When all this is eliminated, what really remains? In place of the representative bodies created by general, popular elections, Lenin and Trotsky have laid down the soviets as the only true representation of political life in the land as a whole, life in the soviets must also become more and more crippled. Without general elections, without unrestricted freedom of press and assembly, without a free struggle of opinion, life dies out in every public institution, becomes a mere semblance of life, in which only the bureaucracy remains as the active element. Public life gradually falls asleep, a few dozen party leaders of inexhaustible energy and boundless experience direct and rule. Among them, in reality only a dozen outstanding heads do the leading and an elite of the working class is invited from time to time to meetings where they are to applaud the speeches of the leaders, and to approve proposed resolutions unanimously – at bottom, then, a clique affair – a dictatorship, to be sure, not the dictatorship of the proletariat but only the dictatorship of a handful of politicians, that is a dictatorship in the bourgeois sense, in the sense of the rule of the Jacobins (the postponement of the Soviet Congress from three-month periods to six-month periods!) Yes, we can go even further: such conditions must inevitably cause a brutalization of public life: attempted assassinations, shooting of hostages, etc. (Lenin’s speech on discipline and corruption.)”
Unfortunately Rosa Luxemburg here is correct, and her writings are prophetic in describing what I regard as the Stalinist tragedy of the 20th century. I believe that political reforms are crucial to your country’s survival. Currently the DPRK is the envy of the developing world in regards to positive liberty (healthcare, education, housing, the right to employment, etc.) But sadly the DPRK lacks almost entirely negative liberty (freedom of speech, protest, religion, assembly, information, internet, press, etc.) which is as fundamental to socialism as positive liberty. This inherent lack of real individual liberty is why many working people do not look onto your country favorably. This lack of liberty will inevitably lead to the total collapse of the DPRK without serious political reforms. This is the lesson of 1989. And the opposite is also true, if you implement too many reforms too quickly, in a reckless way, it will also inevitably lead to the collapse of the DPRK. Hence the motto, if you recklessly and in an unplanned way “give the people an inch, they will take a yard”. You want them to have the yard, but in a way that does not plunge them into extreme poverty.
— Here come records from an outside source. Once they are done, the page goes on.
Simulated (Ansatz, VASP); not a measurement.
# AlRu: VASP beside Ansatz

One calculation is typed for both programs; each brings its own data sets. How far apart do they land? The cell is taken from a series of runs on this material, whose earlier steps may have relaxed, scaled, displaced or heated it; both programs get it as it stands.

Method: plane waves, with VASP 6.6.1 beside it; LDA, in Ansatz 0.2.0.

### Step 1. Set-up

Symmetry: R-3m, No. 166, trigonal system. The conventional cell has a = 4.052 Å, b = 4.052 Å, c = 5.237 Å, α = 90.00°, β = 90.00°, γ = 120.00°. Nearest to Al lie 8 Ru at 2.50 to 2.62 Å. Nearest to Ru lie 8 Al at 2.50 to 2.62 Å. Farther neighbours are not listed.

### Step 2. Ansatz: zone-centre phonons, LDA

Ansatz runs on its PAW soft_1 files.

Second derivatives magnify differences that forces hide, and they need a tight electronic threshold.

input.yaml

One of the key aspects of a Stalinist country is that it denies the actually existing material conditions of political and social life. Officially, the DPRK or any other historic Stalinist country is full of “free and happy” people who wholeheartedly support the government. But unofficially, and in actuality, this is not the case. And often times, no one really takes the “official” ideology seriously, except perhaps children and the country’s leader and central committee, which in a Stalinist country serves as “the only thinking element”, as Luxemburg claimed. These conditions are a result of an unfree society that (unofficially) utilizes post-revolutionary state terror, a hallmark of the Stalinist system. I do not blame you personally, Kim Jong Un, for the conditions of the country who’s leadership you inherited. I do not even blame your father or grandfather. I place the blame onto Stalin himself and on the backward conditions from which the world’s first Workers republic emerged. The tragedy of the Russian revolution is a genuine one.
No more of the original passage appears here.